It’s finally March, the month many New Englanders look forward to all winter long. It’s a month often associated with new beginnings – we turn the clocks ahead, days start to get a little warmer and signs of spring start popping up all over the place.
Another big part of March is the abundance of student art that starts popping up, too, particularly at Steeplegate Mall.
March is Youth Art Month, and every year around this time a big exhibit of Concord School District student artwork goes up inside the mall. It’s one of the few times throughout the year that the mall has some legitimate buzz surrounding it, as there are hundreds of works inside made by kids from across the school district in all grades. The result is a wildly diverse collection of unique works of art.

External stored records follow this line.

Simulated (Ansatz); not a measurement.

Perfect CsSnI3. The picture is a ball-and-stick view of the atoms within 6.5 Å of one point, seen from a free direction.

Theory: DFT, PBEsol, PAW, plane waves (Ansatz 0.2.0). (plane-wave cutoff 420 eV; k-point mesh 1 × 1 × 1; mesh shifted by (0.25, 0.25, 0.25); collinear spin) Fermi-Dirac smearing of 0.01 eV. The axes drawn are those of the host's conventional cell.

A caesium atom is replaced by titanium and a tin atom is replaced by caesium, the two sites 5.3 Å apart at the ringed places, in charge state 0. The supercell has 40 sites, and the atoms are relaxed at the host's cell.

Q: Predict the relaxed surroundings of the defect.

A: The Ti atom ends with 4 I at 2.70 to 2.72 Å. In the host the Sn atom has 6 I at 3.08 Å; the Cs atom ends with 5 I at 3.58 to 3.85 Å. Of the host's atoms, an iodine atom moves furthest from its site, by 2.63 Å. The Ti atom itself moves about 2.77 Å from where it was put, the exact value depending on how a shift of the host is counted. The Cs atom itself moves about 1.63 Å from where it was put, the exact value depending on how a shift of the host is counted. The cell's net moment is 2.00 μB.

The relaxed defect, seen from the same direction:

“It’s about 10 or 12 of us art teachers – we don’t get a lot of opportunity to get together as a district,” said Somayeh Kashi, an art teacher at Rundlett Middle School. “This is my third year at Concord School District, and unanimously we all came out and it was a lot more collaborative – everyone was helping each other out. Just a really great vibe.”
The project not only gives students a chance to show off their work in a public, gallery-type setting, it also allows the teachers to collaborate and share ideas across the district rather than just their own schools. It also offers the teachers a chance to take a step back and reflect on the work they’ve done teaching students their skills.
“Looking at the work, it’s pretty impressive when you see the amount of work coming from all grades,” Kashi said. “It seems to be elevating each year.”
The exhibit features a wide array of pieces covering a slew of mediums and genres. Most of the works are paintings, but you’ll also see small sculptures, photography, collages, works of clay and more. And since there are works from students of all grade levels, there’s just as wide a variety of skill level and interest on display – one of the fun things to do is look at the progression of the artwork through the grades and see how the lessons and techniques progress and advance as you move up the grades.
Since the word “art” can represent so many things apart from paintings and sculptures, the opening reception for the exhibit last Thursday featured students from the Concord High School band playing music in the mall corridor just outside the entrance to the exhibit (across from where Victoria’s Secret used to be). The music really added to the artistic ambiance of the evening, and the reception was packed – we even ran into old buddy Tim Goodwin, who was covering the event for an upcoming Monitor feature.
Given that they know all year that this show comes around in March, art teachers had plenty of time to prepare their students for the exhibit. Teachers have been collecting artwork for this exhibit since September, Kashi said, so there’s been plenty of time to get things in order. That said, it doesn’t mean it’s all that easy to pull something like this together.
“We try to get the other departments involved, such as music – we have live music at the event – and the CRTC (Concord Regional Technical Center) does cookies.”
With basically a full school year of preparation in the rearview mirror, the whole exhibit gets set up in a day – and a very long day, at that, Kashi said. This exhibit took about 5 hours to set up, and it came out looking very impressive.
One of the fun portions of the exhibit is a section with all portraits, done from kindergarten through 12th grade. This allows you to see the artistic and creative progression through each grade.
“It’s pretty amazing when you see it all put together,” Kashi said.
While the mall exhibit is the headliner of Student Art Month, there are other things going on, too.
The State House will feature a student art exhibit through April 5. There is no opening reception for that exhibit, which opened March 11. The exhibit is open during normal State House hours.
The state library will also have a student exhibit on display through the end of March.
And, while it is Youth Arts Month, it is also Music In Schools Month, made official by a proclamation by Gov. Chris Sununu. Sununu has also proposed an increase to the N.H. State Council on the Arts grants budget for fiscal year 2020, so things are looking good for the arts scene around here for the foreseeable future.
Also associated with Youth Arts Month is the 2019 N.H. Poetry Out Loud Championship at the State House this Friday at 5 p.m., as well as a high school short film festival screening at the state library throughout the month of March, with a reception March 31 from 1 to 3 p.m.